Playing with friends/kids and having fun

As a lifelong Halo fan and now father, I recently bought my son a Series S to play Halo together (no local co-op so only option). Every Sunday we set our systems up and dig in for some Halo. The only problem is when we play together my son gets demolished by the high-skill players I bring in. you see, skill-based matchmaking (SBMM) tries to match us to evenly skilled players. The problem is that my son is just learning and I am a weathered old veteran who tends to have high-kill games.

This dynamic takes all of the fun and social elements out of the game in exchange for perpetual even skill level at all times. Because of this, we end up playing side by side, on different screens, in different matches simply doing our own separate things. A far cry from the CE couch co-op or even the social experience of H2 and H3.

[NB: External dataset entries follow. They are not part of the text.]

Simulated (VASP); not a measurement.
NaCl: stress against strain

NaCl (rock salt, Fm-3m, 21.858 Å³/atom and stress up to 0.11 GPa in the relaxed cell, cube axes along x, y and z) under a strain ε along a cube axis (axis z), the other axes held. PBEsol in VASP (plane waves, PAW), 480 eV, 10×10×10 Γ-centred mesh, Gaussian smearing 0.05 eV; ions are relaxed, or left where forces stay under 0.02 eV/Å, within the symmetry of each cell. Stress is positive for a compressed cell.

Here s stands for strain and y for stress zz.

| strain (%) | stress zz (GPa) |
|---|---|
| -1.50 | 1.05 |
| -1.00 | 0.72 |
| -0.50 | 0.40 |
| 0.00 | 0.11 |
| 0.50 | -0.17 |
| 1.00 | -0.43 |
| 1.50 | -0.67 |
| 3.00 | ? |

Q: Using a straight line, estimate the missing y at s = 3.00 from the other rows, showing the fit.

I understand that the algorithm gods have determined that evenly matched games produce the highest player retention metrics and blah blah blah. However, this rigid system does not leave room for mixed-skill level groups like my son and I to play together. Heck, I have a hard time playing with some of my other grown friends for the same reason.

I’m not asking for SBMM to be removed from every playlist, but perhaps we could have a couple left untouched for groups like mine looking for a more SOCIAL experience? Let’s say BTB and the featured playlist of the week to start. That way mixed-skill level groups can play the weekly challenges together and jump into some BTB . To be fair, BTB feels the least punishing so perhaps this has already been implemented to some degree in that playlist.

If there could be a little disclaimer in the description of each playlist to indicate which ones are friendly to mixed-skill level groups, it would be amazing for my son and I’s gaming experience. And I’m sure there are many other groups out there with similar experiences.

Thank you

4 Likes

Stick to Big Team, the larger teams mean a wider range of skill levels are present in the game and more likely to be players around your son’s skill level. It also has lesser skilled players in general than some other modes.

You could always play on a new account and just ease off the gas pedal.

Or find a new game you can both learn together and both be new and inexperienced at.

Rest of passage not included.